Microsoft’s approach to virtualization and the virtualization business was changed by the recent introduction of Windows Server 2008. . That none to gentle dig came from Microsoft COO Kevin Turner as Microsoft kept up the pace of news introductions and executive appearances at the 2008 CeBIT show in Germany.
Turned contended with a pricing structure of “two-third the price of the nearest competitor” and cross platform capabilities, the Microsoft product outpaces its competition. While it is not unusual for tech execs to champion their own products, the noise from Microsoft at this year’s big technology show in Hannover, Germany has been exceptional. The Microsoft surge here has included coming up with a “green” product announcement to match the show’s main theme, a keynote by Steve Ballmer, the appearance by Turner and a sprawling booth. If the thought was that Microsoft might be somewhat reluctant to make a lot of public relations noise following a $1.4 billion fine from the European Union related to monopoly practices, that thought would be really, really wrong.
Turner, the former CIO of WalMart was effusive in his praise of virtualization and in Microsoft’s approach. Microsoft’s Hyper-V is the name given to the company’s hypervisor approach that formerly went under the code name of Viridian. Virtualization will “have a significant impact” on the value IT delivers to business, Turner noted. Part of that impact will be the ability for the CIO to “save a lot of money,” he said.
Virtualization, along with mobility, collaboration and knowledge management represents four of the most rapidly advancing technologies said Turner. Those four technologies were also the ones championed by Ballmer a day earlier at CeBIT.

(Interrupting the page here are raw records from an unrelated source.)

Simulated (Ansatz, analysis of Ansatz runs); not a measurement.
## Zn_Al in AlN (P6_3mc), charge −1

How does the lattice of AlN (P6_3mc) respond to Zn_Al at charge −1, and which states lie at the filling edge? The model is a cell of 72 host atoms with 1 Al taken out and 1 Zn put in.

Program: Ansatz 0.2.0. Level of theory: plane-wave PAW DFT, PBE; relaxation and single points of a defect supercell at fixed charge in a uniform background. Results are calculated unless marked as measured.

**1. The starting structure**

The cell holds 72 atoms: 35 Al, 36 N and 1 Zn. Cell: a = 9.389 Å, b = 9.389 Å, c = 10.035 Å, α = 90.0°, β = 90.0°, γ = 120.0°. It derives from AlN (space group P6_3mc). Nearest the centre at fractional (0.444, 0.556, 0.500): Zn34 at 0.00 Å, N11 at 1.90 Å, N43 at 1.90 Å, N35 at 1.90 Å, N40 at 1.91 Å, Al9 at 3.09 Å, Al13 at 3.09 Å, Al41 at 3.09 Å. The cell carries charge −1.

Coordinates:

He also mentioned Microsoft’s recent announcements regarding interoperabilityas a significant and “important strategic shift” for the company. He also championed the idea of software plus services as more flexible for the corporate IT executive as opposed to vendors solely offering software as a service . In response to audience questions about pricing Microsoft products at a lower rate for developing countries, he said the company has recently made pricing moves that address that issue.
One continuing concern for the company is piracy of its products. Price cutting, “does not fix piracy,” said Turner who added that the piracy issue has been a “real learning curve to me.” He said the company continues to investigate new methods for combating piracy.